Out of Control Super-Delegates
In a move that highlights the potential for mass chaos at the Democratic Convention, Florida Congressman Tim Mahoney is floating the idea of a super-delegate coalition throwing both Hillary Clinton and Barack Obama overboard in favor of…wait for it…Al Gore.
While much has been made by the Obama camp of the destructiveness of super-delegates frustrating the will of 51% of Democratic primary voters, the potential of frustrating the will of 100% of Democratic primary voters would be infinitely worse.
And the prospect of yet another droning, preachy Al Gore campaign is enough to make moderates run screaming for the exits from a Democratic Party that currently holds a significant advantage among this critical swing demographic.

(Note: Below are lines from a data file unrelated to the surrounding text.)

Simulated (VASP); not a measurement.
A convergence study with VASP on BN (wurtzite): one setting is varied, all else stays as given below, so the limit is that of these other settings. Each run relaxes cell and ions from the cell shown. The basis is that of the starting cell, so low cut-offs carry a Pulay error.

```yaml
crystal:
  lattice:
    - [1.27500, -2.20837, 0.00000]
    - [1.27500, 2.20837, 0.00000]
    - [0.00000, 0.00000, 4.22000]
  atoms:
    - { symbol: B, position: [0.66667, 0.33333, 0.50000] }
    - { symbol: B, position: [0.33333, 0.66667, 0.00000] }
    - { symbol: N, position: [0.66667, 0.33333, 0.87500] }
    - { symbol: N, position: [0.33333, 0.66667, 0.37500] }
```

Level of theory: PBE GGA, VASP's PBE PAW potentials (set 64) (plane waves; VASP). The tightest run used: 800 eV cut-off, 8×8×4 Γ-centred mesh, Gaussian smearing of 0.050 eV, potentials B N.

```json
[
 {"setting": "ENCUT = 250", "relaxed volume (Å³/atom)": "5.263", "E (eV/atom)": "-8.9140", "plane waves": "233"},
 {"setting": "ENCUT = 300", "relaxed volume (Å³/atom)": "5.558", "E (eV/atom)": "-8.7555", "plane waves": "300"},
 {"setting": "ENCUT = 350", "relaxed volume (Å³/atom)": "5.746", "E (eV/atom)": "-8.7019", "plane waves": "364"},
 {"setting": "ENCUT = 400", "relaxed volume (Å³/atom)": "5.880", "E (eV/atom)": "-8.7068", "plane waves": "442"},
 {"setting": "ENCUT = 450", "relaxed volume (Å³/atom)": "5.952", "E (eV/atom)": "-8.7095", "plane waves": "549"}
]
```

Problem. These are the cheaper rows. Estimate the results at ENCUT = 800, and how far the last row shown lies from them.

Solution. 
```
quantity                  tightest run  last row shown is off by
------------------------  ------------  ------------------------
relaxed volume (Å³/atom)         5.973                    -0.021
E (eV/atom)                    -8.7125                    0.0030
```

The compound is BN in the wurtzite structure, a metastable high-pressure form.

Well, that’s cute and all, but besides it being utterly absurd, it’s mathematically impossible. There are 795 superdelegates, so even if 100% of them went with Gore (in itself, a pipe-dream) they wouldn’t have the numbers to overthrow the pledged delegates of either candidate.
Of course technically the pledged delegates could defect at the convention and go with the superdelegate third candidate. Oh and also Obama and Clinton could divorce their spouses, declare that they are getting eloped, and then run a unified ticket, with the first and second slot based on the toss of a Cuban penny and the pledge to make Bush Secretary of Defense.
It’s gotta be something in that Florida air…
Heh. Wouldn’t this be an echo of the 1952 convention where the delegates drafted Adlai Stevenson? That was before my time but from what I understand, there’s some similarity in the appeal of Stevenson and that of Gore, to academic types while they’re not very well liked among the blue collars and ‘common folk’, too.
!!!!SuperDelegates Gone Wild!!!!
I can hardly wait for all the late-night commercials for the DVD series, complete to CGI electro-pasties.
I actually would like Gore the best out of the three, but can see that he has limited appeal among the masses. Though I also would have voted for Adlai, if I was alive in 1952. That being said, its not a viable solution to the Democratic nomination mess. The Democrats are very short-sightedly burning themselves out in the primary fights, instead of concentrating on the real contest.
Tully: I think Spitzer was to have starred in that one, but they’re having to rework the title now.
Well, one difference from 1952: Stevenson really was drafted — in the sense that he, like most viable potential candidates for the Democrats, didn’t particularly want to run. All of them were well aware that the Democrats had no chance against Eisenhower, no matter who they ran. What he was doing was helping his party avoid a nasty internal fight.
In 2008, in contrast, lots of people expect that the Democrats can win the election (although they might yet manage to snatch defeat from the jaws of victory). I could see Gore deciding to do the noble and self-sacrificing thing and run, if the Democrats were essentially in a position of waiting until the stellar Republican candidate was out of office. But McCain, no matter how much one likes him, is not an overwhelming favorite going in. And I can’t see Gore taking another run where he would be expected to make a serious effort to win an office that I suspect he is just as happy to have avoided.